[squeak-dev] Max source method length? Max string length? Max change set size?

Wed May 18 09:41:08 UTC 2011

On 18.05.2011, at 05:28, Igor Stasenko wrote:

> Aha, so you're talking not about code directly authored by humans but
> rather indirectly/automatically generated code,
> which like i said is a form of abuse because it actually turns a
> source code into data storage (and of course sometimes
> it is hard to invent something better, but it doesn't makes it less abuse ;).
> 
> I would not bother about limits, because it is not a big deal, in your
> framework you could always detect if method's size surpasses certain
> reasonable limit, then you can simply split it onto number of smaller
> methods and then generate a root method to invoke them one by one in
> order initialize things in specific order.

Of course you can do that, it's just more work.

I ran into the limits of the max jump distance being 1024 bytecodes, and the number of temps being limited to 64. That meant I had to split into different methods. That meant I had to figure out how to pass the intermediates into the next method. Also, both cases of a conditional must be in a single method, so each branch needs to spill over separately. Etc.

If I had created the code generator from scratch I would have designed it to not run into the limits in the first place. But instead I modified a code generator that used to output C. And a C function has virtually no limits, at least compared to a Squeak method.

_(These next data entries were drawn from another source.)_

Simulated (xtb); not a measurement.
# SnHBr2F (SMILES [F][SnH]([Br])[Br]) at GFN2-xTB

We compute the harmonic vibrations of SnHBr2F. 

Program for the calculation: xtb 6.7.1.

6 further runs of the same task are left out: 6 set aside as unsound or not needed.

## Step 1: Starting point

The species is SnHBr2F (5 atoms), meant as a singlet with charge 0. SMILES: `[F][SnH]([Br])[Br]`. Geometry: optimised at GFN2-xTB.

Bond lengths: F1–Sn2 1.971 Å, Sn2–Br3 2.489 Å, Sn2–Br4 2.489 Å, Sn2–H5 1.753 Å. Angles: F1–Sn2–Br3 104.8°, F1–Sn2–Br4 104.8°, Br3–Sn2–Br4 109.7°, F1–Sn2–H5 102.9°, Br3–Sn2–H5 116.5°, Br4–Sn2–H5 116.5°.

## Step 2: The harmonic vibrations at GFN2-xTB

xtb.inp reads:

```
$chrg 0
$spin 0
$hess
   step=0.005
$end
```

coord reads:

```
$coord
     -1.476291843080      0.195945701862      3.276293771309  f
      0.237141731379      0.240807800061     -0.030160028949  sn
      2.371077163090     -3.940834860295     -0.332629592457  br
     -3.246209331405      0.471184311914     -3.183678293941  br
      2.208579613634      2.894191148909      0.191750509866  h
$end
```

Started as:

I wonder if compiler magic could remove the limits without having to change the VM. Like, if there are more than 63 temps, make the 64th temp be an array to hold the spillover temps. Same for literals, method arguments, block arguments, inst vars. For large jumps, do a series of unconditional 1024 byte jumps. The most severe limit might be stack depth, it might have to reify the stack into an array. The hard limit on CompiledMethod size would be 1 GB, because the PC is a positive SmallInt?

The benefit would be that for reasonably sized methods there would be no penalty at all, but there would not be artificially low limits either when you happen to do something unreasonable :)

I can see how this would work for the interpreter. And since bytecode semantics would be unchanged, it should even work for Cog? Of course, it rarely translates large methods anyway.

- Bert -